Friday, August 07, 2009

James Bond Daily: From Russia With Love

After the sidetrack of Diamonds Are Forever into the American underworld, From Russia With Love gets Bond back to his most obvious (though not most common) home: European East-West intrigue. The first two-fifths of this book, a section called "The Plan," traces a plot hatched by SMERSH, the secret Soviet terror agency, to cripple its enemies by framing and killing a Western spy in a place where they can guarantee immediate, scandalous media coverage. And, as you might have guessed, the Western spy they decide to trap is 007.

And then the rest of the book is "The Execution," in which Bond takes the bait -- gorgeous Tatiana Romanova, a young woman in the Soviet secret apparatus whose cover story is that she fell in love with Bond from his file -- in Turkey, pokes about a bit there with the head of station, Kerim Bey, and then takes the Orient Express back to Paris. The assassination plot takes Bond almost entirely by surprise, and he only just makes it out alive. (As, of course, we know he must have, since we can see the list of later 007 novels on the card page.)

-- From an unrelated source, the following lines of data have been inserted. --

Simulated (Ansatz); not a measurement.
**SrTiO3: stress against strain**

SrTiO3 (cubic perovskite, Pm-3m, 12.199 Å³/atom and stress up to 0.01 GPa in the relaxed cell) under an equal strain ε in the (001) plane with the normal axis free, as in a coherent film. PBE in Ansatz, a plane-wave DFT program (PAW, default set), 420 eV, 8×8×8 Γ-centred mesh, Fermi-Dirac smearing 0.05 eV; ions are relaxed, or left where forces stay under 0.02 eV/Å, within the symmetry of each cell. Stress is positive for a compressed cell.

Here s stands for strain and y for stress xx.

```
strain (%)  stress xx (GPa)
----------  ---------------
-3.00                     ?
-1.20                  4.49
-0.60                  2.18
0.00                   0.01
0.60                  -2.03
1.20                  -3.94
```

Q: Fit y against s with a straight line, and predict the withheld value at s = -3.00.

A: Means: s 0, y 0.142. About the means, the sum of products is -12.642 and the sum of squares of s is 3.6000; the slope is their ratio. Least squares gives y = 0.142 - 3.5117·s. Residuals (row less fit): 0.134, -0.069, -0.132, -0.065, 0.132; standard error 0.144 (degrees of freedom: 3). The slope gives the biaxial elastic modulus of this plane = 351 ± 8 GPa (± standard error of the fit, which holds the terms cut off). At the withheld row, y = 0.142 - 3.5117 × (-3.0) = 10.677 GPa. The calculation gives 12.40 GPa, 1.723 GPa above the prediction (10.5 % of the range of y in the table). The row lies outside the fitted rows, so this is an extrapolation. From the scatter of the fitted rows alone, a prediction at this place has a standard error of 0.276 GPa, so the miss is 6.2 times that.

Bond talks a bit too much in this book, in a sometimes too-Hemingwayesque rush of short sentences. Fleming is better with his other characters' dialogue, and only indulges his mid-century taste for phonetic dialect in a mercifully few instances. But From Russia With Love is a lesser Bond novel, the thriller equivalent of those horrible "keyhole" essays many of us were forced to write in school -- it tells us what it's going to tell us, and then it tells us. (Thankfully, it doesn't finish up the keyhole by then telling us what it told us.) Fleming is experimenting a bit with his structure, particularly in not bringing Bond onstage until nearly halfway through the novel, but the important thing to remember about experiments is that not all of them succeed. This one isn't a failure, but it's not a pure success, either. (Among other things, there are two excellent villains here in Rosa Klebb and Donovan Grant, who aren't given enough to do in scenes with Bond and are both dispatched too quickly.)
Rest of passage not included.